Bear Stearns and RI as Percent of GDP

by Calculated Risk on 6/08/2007 05:26:00 PM

In a June 6th research note, economists at Bear Stearns miscalculated Residential Investment (RI) as a Percent of GDP. This error, in part, led to their conclusion:

"We think house prices, sales, and starts will begin to stabilize."
Bear Stearns, June 6, 2007
Residential Investment as Percent of GDPClick on graph for larger image.

This graph shows Residential Investment as a percent of GDP calculated correctly (red), and incorrectly (dashed purple, Bear Stearns).

It appears Bear Stearns incorrectly used the chained dollars. This is incorrect because the price deflators are different for both series (RI and GDP). The correct calculation is to use nominal dollars for both series for each period (we are calculating RI as a percent of GDP for each period, so RI is normalized by GDP).

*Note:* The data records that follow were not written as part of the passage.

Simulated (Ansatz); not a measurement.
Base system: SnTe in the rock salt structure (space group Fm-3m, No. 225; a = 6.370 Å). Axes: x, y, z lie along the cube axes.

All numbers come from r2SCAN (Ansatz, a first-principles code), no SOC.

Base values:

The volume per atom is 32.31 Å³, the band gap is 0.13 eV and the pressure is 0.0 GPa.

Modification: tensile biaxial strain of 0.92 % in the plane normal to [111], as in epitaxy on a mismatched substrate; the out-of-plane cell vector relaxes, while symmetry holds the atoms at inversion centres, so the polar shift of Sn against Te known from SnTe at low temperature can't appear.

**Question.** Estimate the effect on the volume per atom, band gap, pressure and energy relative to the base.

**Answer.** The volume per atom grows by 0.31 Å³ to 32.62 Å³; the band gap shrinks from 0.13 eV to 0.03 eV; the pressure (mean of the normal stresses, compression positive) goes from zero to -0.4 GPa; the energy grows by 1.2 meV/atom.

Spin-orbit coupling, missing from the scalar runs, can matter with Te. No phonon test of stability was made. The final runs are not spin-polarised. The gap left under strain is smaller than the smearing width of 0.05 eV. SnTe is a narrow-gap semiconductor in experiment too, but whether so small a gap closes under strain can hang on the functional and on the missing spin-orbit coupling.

Looking at the dashed line, Bear Stearns chief economist David Malpass recently wrote in Barron's:
"The first-quarter GDP data show residential investment just now getting back to its normal share of GDP (4.5% in the first quarter versus the 4.4% average in the 1990s)."
In fact, Residential Investment (RI) as a percent of GDP is currently 5.07% (not 4.5%) and the average in the '90s was 4.08% (not 4.4%).

Here are the numbers from the BEA:

Q1 GDP: $13,613.0 Billion
Q1 RI: $690.5 Billion
RI as % of GDP: 5.07%

I've written Bear Stearns, and I'll post any response or correction.